Making social science accessible

18 Jul 2023

Europe

UK in the world

Mark Webber takes stock of last week’s NATO Summit, arguing that, while the meeting was productive, the alliance needs to do more to outline Ukraine’s path to future membership.

Did the outcome of last week’s NATO summit live up to the hype?

The meeting certainly started well with Turkish president Recep Tayyip Erdoğan withdrawing his objections to Sweden’s entry into the alliance. It also ended on a high with Secretary General Jens Stoltenberg referring to the meeting’s ‘historic’ importance. Prime Minister Rishi Sunak described it as a ‘landmark.’

A cynic might point out that last July’s summit in Madrid was equally ‘transformative’, as indeed, was the ‘pivotal’ gathering of NATO leaders in Brussels in June 2021.

NATO summits aren’t meant to be routine. The grind of diplomatic compromise and detailed policymaking is left to permanent representatives at NATO HQ and preparatory meetings of foreign and defence ministers. Summits provide a high-level stocktake – the meeting declaration being a strategic and political conspectus of where NATO stands on the security issues of the day (with portentous language to match).

Perhaps more importantly, the point of summits is to signal resolve and solidarity among the allies. Putting leaders together in the middle of the most consequential war in Europe since 1945 was bound to test that premise. Ukrainian president Volodymyr Zelensky complained that the communiqué’s ‘vague wording’ on the prospects of NATO membership for his embattled country was ‘absurd’. UK defence secretary Ben Wallace retorted that Ukraine needed to show ‘gratitude’ for the huge amounts of arms it was receiving to ward off Russian occupation.

That tiff was soon over. Wallace was ticked off by Sunak and issued what was, in effect, an apology. Zelensky went on to applaud the ‘success’ of the summit and said he understood ‘that Ukraine cannot become a member of NATO while the war is ongoing’ (the main reason why Washington, backed by Berlin, wanted to tone down the communiqué’s language).

Zelensky’s initial complaint did, however, have some merit. At Vilnius, the allies loudly proclaimed that ‘Ukraine’s future is in NATO’. But that was a formulation that had changed little since NATO’s Bucharest declaration of 2008. The bureaucratic hurdle of a Membership Action Plan (MAP) was removed, a step that paralleled the experience of Finland whose membership was fast tracked in 2022. But in place of a MAP for Ukraine a frustratingly opaque reference was inserted at Vilnius to unspecified ‘conditions’ the country still needed to meet. Some observers likened this to being placed in diplomatic purgatory.
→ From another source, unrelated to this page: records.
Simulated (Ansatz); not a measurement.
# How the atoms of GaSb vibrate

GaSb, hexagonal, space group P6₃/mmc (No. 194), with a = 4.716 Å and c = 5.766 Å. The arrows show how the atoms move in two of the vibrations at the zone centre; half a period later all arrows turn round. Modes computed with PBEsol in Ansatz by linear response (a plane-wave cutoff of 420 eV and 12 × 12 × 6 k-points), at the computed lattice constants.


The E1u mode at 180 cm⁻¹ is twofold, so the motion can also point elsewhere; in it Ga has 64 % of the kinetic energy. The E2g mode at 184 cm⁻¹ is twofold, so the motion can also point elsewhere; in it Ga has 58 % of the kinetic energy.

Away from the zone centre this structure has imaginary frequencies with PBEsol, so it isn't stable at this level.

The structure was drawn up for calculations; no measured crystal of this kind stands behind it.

At the summit a new NATO-Ukraine Council met for the first time, with Zelensky in attendance. But that too was less than it seemed. Replacing the moribund NATO-Ukraine Commission, the Council is meant to serve as a ‘crisis-consultation mechanism.’ Exactly how – or indeed, why – was not made clear. Ukraine is already integrated into the Ukraine Defence Contact Group (the main multilateral body for coordinating assistance to Ukraine) and sits on a number of working groups with NATO under the terms of the Comprehensive Assistance Package (an initiative in existence since 2016). It was thus easy to reach the conclusion that the new Council was more diplomatic performance than a serious effort at progressing allied support.

Greater movement was evident on the side-lines of the summit. On day one, a coalition of eleven NATO allies (that included the UK) announced they would train Ukrainian pilots to fly (as yet undelivered) F-16 fighter jets.  Emmanuel Macron declared that France would provide Ukraine with long-range SCALP missiles. A G7 statement agreed to ‘formalize’ these overlapping ‘bilateral security commitments and arrangements.’ Like NATO’s own communiqué this too was imprecise and vulnerable to future cavilling. Yet it contained far tougher language than NATO could manage – to defend Ukraine and to deter ‘Russian aggression in the future.’ Further, the G7 position was catalytic. NATO’s four Nordic states (plus Sweden) immediately issued a statement in support, as did the governments of Czechia, the Netherlands, and Spain.

This patchwork of agreements and announcements tells us something important about NATO. The alliance is too big and too cumbersome to effectively coordinate a coalition war effort in support of a partner. Consensus decision-making simply gets in the way. NATO also lacks any supranational authority. Decisions on how and with what to arm Ukraine are thus left to individual allies or informal coalitions.

NATO’s more substantive contribution in the face of Russian belligerence has been to take care of the collective defence of its own members. The Vilnius summit signed off on new ‘regional defence plans’, the most comprehensive guidance for dealing with the Russian threat since the end of the Cold War. Although detail was lacking these plans will shape the NATO Force Model already agreed at Madrid, as well as a new Allied Reaction Force.

The alliance also reaffirmed the 2014 defence investment pledge. That directs the allies to spend at least 2% of GDP on their armed forces. NATO lacks powers of enforcement here but the political pressure to meet the target is intense. In 2014, only three allies (Greece, the US and the UK) were up to the mark. NATO data for 2023 shows that eleven members were over the threshold. More impressively, all the allies (except Iceland, a country with no armed forces) now meet a related NATO target to spend at least 20% of defence budgets on new equipment.

And, easily missed in a long communiqué, NATO agreed to launch a new Defence Production Action Plan, a Virtual Cyber Incident Support Capability, and a new centre to monitor threats (mainly from Russia) to undersea cables. New NATO centres of excellence on space and climate change were also welcomed.

Overall, then, the summit was productive, if not necessarily historic. At Vilnius, allied leaders re-committed to collective defence. They were less emphatic in extending that privilege to Ukraine. But if NATO is serious in standing up to Russia, then Ukraine, the country on Europe’s frontline and possessed of the continent’s most battle-hardened militaries, deserves a clearer route to membership.

An invitation and a format of accession can only realistically follow once Russia is vanquished. No one can foresee when that point will be reached or what it will look like. But allied leaders will need to decide soon what part the alliance will play in Ukraine’s long-term security future. If they don’t, NATO’s relevance as Europe’s principal defence body will increasingly be open to question.

By Mark Webber, Professor of International Politics at the University of Birmingham.